My expectations going into the scholarship were that the academic part would take up the main chunk of my time, and that was correct. It’s also been the best part of the scholarship, spending time on the equipment and spending time out in the field has been very rewarding and taught me a lot of skills that I wouldn't have learned otherwise.
The leadership element of the scholarship was very beneficial. The key skills that I took from it were: learning how to work as a team, learning how to apply myself in a team scenario based on my personality, how to apply myself as a leader based on my personality and what tasks I should take on and what tasks I should probably avoid.
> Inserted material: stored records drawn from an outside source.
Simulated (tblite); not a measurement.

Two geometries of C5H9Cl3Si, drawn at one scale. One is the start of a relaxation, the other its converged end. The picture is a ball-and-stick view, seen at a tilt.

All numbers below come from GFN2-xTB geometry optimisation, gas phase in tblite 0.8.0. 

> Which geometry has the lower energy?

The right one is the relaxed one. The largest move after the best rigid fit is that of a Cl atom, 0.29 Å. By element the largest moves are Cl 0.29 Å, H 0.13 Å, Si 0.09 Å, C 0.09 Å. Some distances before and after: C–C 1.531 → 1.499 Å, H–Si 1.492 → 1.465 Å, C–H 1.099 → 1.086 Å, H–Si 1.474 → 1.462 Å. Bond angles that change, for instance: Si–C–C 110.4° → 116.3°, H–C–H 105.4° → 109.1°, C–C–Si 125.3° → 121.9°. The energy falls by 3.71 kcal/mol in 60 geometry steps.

Currently studying Geological Science at University of Leeds
My project uses laser ablation inductively coupled plasma mass spectroscopy to analyse trace elements in natural gold from the Caledonian mountain range in Scotland. The reason I chose this particular project is because it focuses on a branch of research in mineralisation that is not at the forefront, but is very important and in the background. Most research in most universities occurs around porphyry systems, which are volcanic mineralising systems, and epithermal systems as well. The speciality at Leeds in the Ores and Minerals group is orogenic mineralisation, and orogenic gold.
Without the scholarship I wouldn’t have been able to go to the Society of Economic Geologists Undergraduate Conference in Vancouver this year. Most people are advised to go once, and that’s in their third year when they’re looking for jobs. Being able to go twice (once funded by the Scholarship and once self-funded) and hopefully present a poster each time will be very useful for building my network and getting recognised in that area of the world.